Project Requirements
This project is to extract and analyze the publications and citations of university faculty based on the Google Scholar pages.
Stage 1: Extract basic publication and citation information for a given faculty Input: The URL of the Google Scholar profile page of a faculty Outputs: Extract every individual publication of the faculty. For each publication, extract its title, authors, publication venue (conference name for conference publication publications, journal name and volume/issue numbers for journal publications), page numbers, publication year, citation count, and citation link. Individual author names should be separated. The citation link is the URL that links to the (first) page that contains the publications that cite the publication under consideration. The extracted records are exported to an XML file and Excel file. Requirement: Minimize the number of query submissions/downloads from Google Scholar site.
Stage 2: Extract information of all publications that cite a given publication P and determine whether a citation is a self-citation. Input: A given publication P and the URL L of the (first) page that contains the publications that cite P. Output: Compute the number of self-citations and non-self-citations for P among the publications that cite P. A publication p1 that cites P is a self-citation if p1 and P share at least one author. Requirement: Minimize the number of query submissions/downloads from Google Scholar site.

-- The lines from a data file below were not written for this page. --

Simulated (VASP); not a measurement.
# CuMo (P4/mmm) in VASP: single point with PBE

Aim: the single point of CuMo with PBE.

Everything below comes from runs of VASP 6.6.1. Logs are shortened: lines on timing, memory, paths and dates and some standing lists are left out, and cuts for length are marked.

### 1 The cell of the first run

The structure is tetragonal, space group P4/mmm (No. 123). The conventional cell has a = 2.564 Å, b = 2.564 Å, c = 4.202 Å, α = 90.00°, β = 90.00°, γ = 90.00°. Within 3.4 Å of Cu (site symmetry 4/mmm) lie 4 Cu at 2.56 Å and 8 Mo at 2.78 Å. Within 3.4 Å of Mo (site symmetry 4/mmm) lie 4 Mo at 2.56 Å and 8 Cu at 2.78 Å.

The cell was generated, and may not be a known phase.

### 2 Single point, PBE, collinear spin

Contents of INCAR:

Stage 3: Combine Stage 1 and Stage 2 programs to find the non-self-citation count for every publication of a given faculty from the Google Scholar site. Input: The URL of the Google Scholar profile page of a faculty Output: The same as for Stage 1 except that the non-self-citation count for each publication is added to the result.
Stage 4: Compute the i10-index (the number of publications that have at least 10 citations) and H-index (the largest number h such that there are h papers with each having at least h citations) based on both the total citation and non-self-citation. Also compute the ratio of non-self-citation over the total citation. Input: The output of Stage 3. Output: The i10-index based on the total citation, the i10-index based on non-self-citation, the H-index based on the total citation, the H-index based on non-self-citation, the ratio of non-self-citation over the total citation.
Stage 5: Divide the publication records of a given faculty by year. Input: The output of Stage 1. Output: Divide the input by year with the publications for more recent years listed first.
Stage 6: For the list of Google Scholar faculty profiles, compute the total citation count, the total non-self-citation count, the average citation count, the average non-self-citation count, the total i10-index, the total i10-index based on non-self-citation, the average i10-index, the average i10-index based on non-self-citation, the average H-index, the average H-index based on non-self-citation, the ratio of total non-self-citation over the total citation.
Weekly Progress
Since, I have done first two phases during first semester, at the beginning of the spring semester I started with third phase.
Week 1 & 2 & 3 & 4
Working on Phase 3
Major difficulties were, sending multiple requests to Google's server and as a result being banned by Google (it is basically local IP ban)
Week 5 & 6 & 7
Working on Phase 4
Week 8 & 9
Working on Phase 5
Week 10 & 11 & 12
Working on Phase 6